9800 GTX and CUDA performance problems Slower than 8800 GT in some cases

I really don’t understand what’s happening but I am seeing my 9800 GTX perform slower than an 8800 GT on some of my tests. In some cases it can take almost twice as long to complete a task! In other tests it comes out much faster. I understood that the 9800 GTX was just an 8800 GTS 512 running at higher clock speeds - is that true? I’m using CUDA 1.1. Any help would be much appreciated.

Can you say more about your setup?:

  • Are both cards in the same computer?
  • Which PCI-Express slots are they installed in?
  • Do you know if your kernels are compute-bound or memory bound?
  • If memory bound, what does bandwidthTest in the SDK report for the two cards?

I have been swapping the cards in and out of the same slot in the same computer. Its a 16X PCI-E 2.0 slot on an i5400-based motherboard. Actually I’ve also tried it on another PC with a 16X PCI-E 1.0 slot on an old nForce4-based motherboard with similar results.

I’m really not sure if they are memory bound or computation bound. They don’t do an awful lot of maths although there is a division (which is quite costly I believe). Otherwise its mostly just texture lookups (with bilinear filtering) and some coallesced reads and writes.

I’ll try the bandwidthTest.

But surely the 9800 GTX should basically be faster in every way shouldn’t it? There isn’t something wierd about the architecture I need to be aware of is there?

The only thing I can think of that might be important is that I found blocks of 512 (rather than 256 for instance) threads to perform best on the 8800 GT. Could this be my problem?

Yes, as far as I know, the 9800 GTX should be faster than the 8800 GT in all aspects: computation and memory transfer. However, I’ve seen a weird driver bug with CUDA 1.1 that mysteriously handicapped my 8800 GTX’s memory bandwidth until I started X.org. (CUDA 2.0 beta fixed this) I don’t think this is your problem, but I’m asking about the configuration mostly to narrow down the bug.

Actually… Now that I think about it, I don’t believe the 9800 GTX is supported in CUDA 1.1. Technically, it isn’t supported in CUDA 2.0 beta either, but there have been successful reports of people using it anyway. (9800 GTX was released after CUDA 1.1 and CUDA 2.0 beta) Can you try the CUDA 2.0 beta driver and toolkit and see if this helps? You might be hitting some kind of driver incompatibility in the older version.

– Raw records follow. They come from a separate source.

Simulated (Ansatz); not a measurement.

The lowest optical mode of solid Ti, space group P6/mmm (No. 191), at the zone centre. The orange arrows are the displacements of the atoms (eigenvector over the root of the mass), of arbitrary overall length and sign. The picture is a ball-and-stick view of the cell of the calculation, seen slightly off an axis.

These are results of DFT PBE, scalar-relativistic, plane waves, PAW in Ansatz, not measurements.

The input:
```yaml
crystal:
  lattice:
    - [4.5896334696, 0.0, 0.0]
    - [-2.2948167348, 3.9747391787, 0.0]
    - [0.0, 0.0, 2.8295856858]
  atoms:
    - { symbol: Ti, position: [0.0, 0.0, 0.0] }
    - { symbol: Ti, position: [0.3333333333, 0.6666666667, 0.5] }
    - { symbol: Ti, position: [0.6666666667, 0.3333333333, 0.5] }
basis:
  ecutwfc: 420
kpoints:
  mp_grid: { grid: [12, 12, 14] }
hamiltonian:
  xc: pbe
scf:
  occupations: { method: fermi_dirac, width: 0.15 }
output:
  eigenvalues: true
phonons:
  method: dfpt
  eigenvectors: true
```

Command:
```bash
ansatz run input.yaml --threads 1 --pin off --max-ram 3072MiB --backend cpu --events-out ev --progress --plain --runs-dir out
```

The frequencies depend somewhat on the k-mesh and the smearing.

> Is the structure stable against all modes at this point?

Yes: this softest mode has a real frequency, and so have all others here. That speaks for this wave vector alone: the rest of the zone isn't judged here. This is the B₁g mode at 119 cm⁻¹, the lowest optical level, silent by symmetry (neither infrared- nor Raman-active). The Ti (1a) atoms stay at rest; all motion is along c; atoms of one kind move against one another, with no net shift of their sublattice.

I’ve got the results of the bandwidth test and there are no suprises there. This is for the PCI-E 2.0 slot:

8800 GT

Host (pinned) -> Device: 5,129.8 MB/s

Device -> Host (pinned): 4,524.3 MB/s

Device -> Device: 47,874.4 MB/s

9800 GTX

Host (pinned) -> Device: 5,564.7 MB/s

Device -> Host (pinned): 4,759.2 MB/s

Device -> Device: 56,308.4 MB/s

I think you may have a point with the CUDA versions but I’m not sure its possible to run CUDA 2.0 beta on the 9800 GTX since there is only one version of the driver that supports CUDA 2.0 and it doesn’t support the 9800 GTX. Also, I thought CUDA was meant to be compatible with future hardware without recompilation?

Ah, ok, for some reason I thought you were using a driver from the CUDA 1.1 release. So you are using a driver newer than the CUDA 2.0 beta driver? (And ignore my statement about the toolkit. You are right that code compiled with the older toolkit ought to run on the newer drivers, as far as I know.)

Yep, I’m using a newer driver.

It looks like its probably all down to the texture cache and my access patterns. My run times seem to be very sensitive to the size and shape of my thread block. Strangely what works well on the 8800 GT also works well on the 8800 GTS 640 but not on the 9800 GTX. Is there a way to get a better idea of what is going on?

improper memory access may reduce the program execution speed. I faced such an issue, output was absolutely right, but memory accessing was a little bit wrong (array indexing out of bound). When I run my program in EmuDebug mode it crashed with the infamous access violation error message box. Fixed it and back to speed. (But these all happened with 8800GTS)

You may also look into something like that.

Definitely looks like its the texture cache. I’ve found that depending on the exact details of my computation I fall into one of two cases:

  1. Computation and (non-texture) memory bandwidth limited - minimum amount of arithmetic and maximum amount of coallesced reads and writes is crucial

  2. Texture memory bandwidth limited - most efficient use of texture cache is crucial

I think that I originally tuned my program for case 1 and then threw a case 2 at it. Strangely the cost of getting it wrong seems to be much higher on the 9800 GTX than the other cards. Maybe it has higher latencies or something?

I’m still interested if anyone has any information on the texture cache and how to measure or model hits and misses.

Actually there is more to this. Texture cache is certainly a factor but I am also seeing very eratic and generally poor performance as soon as I use any driver newer than 169.21.

The attached graph demonstrates what I’m seeing. If you look at the dark blue and dark red plots they are for Forceware 169.21 drivers. They are well defined and totally repeatable. Also you will notice that the second pass is a mirror image of the first - thats a feature of an inherent symmetry in the calculation. Now look at the bright red and blue plots. They are for the latest 177.35 drivers. They follow the darker plots quite closely in places (although they are slightly higher) but over most of the plot they are massively inflated in a fairly haphazard kind of way. The effect is only vaguely similar on repeated runs. Also notice that it doesn’t obey the inherent symmetry in the calculation!
cuda_drivers_perf.gif